There it is… the St. Croix River where I spent many happy summers as a child… snaking south 164 miles from northern Wisconsin – a good bit of it as the border between Minnesota and Wisconsin – until it finally joins the Mississippi. I remember chanting “M-iss-iss-ipp-i” as we rolled along in a 1954 Ford Station Wagon bound for tiny Marine-on-St-Croix and a day of canoeing.

 We would spend the whole day on the river. We’d stop at an island or sandbar for lunch. I can see us kids now…sitting on the river bank eating egg salad sandwiches. We would dig our toes into the warm, weedy water, watching green clumps of weeds and grass float lazily past….

I haven’t been back in a long time. But the river looks the same….

The day is overcast and muggy and the mosquitoes are out. Water laps at the shore as kingfishers dip and swoop, looking for a meal. A creek burbles, unseen, down the hill, hidden under a tangle of grasses and trailing vines. Patches of duckweed dot the still pools along the shore. There is a unique smell that lurks in the still places of Minnesota lakes and rivers which I’ve never found anywhere else. I gaze out into the current… it looks like there are some fish out there…. My nephew, Alex, caught a good sized bass the other day.  


In 1890 over 850 million board feet of timber floated down this river from the vast pine forests of the St. Croix Valley. The days of logjams miles long and nine feet high are long gone,  but the water is still brown…  presumably from the tannic acid in the wood pieces still floating near the shore.

 A little more than a hundred years ago, my great-grandfather bought a cabin in Marine on the river, built of red oak logs felled right there on the banks. My brother and his family still live in that cabin (significantly remodeled) today.


In a tiny museum housed in an old bank vault in nearby Stillwater, Minnesota, there is an exhibit on old Marine – pictures of the men who settled it and examples of the tools they used hanging on the wall. But they were not only lumberjacks and barons; there were farmers from Sweden and Finland who built sturdy little cabins and raised large families within those neatly dove-tailed logs.

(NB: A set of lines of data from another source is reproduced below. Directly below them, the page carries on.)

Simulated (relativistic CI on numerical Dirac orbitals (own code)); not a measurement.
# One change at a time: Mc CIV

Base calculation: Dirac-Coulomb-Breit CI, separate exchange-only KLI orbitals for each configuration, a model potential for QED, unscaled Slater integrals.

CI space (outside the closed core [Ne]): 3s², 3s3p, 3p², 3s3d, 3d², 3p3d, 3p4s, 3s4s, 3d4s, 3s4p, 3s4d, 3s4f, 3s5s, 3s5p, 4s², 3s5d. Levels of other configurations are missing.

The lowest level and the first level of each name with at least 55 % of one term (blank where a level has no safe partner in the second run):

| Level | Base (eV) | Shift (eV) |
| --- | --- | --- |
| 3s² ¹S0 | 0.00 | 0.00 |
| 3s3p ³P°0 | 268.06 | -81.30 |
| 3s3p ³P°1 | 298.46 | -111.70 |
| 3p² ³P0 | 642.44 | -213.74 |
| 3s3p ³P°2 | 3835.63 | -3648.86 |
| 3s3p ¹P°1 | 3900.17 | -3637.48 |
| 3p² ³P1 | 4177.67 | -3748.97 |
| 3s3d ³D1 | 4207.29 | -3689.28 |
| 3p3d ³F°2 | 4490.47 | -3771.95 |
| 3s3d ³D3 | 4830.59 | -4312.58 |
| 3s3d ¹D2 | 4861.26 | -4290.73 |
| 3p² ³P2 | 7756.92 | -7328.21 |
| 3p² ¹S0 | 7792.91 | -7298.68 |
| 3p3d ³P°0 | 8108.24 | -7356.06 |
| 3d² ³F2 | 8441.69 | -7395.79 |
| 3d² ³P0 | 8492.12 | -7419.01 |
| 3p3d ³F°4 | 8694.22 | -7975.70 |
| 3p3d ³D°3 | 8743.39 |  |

This week Marine-on-St- Croix, one of the oldest towns in Minnesota, celebrated it’s 175th anniversary. The day featured a town picture, egg and gunny sack races, a picnic, and entertainment by local musicians.


This river and this town are examples of those special places; places which have been preserved by people who understood their value – and were willing to fight for them.  Let us hope that our children and grandchildren will continue to preserve the heritage of all such places.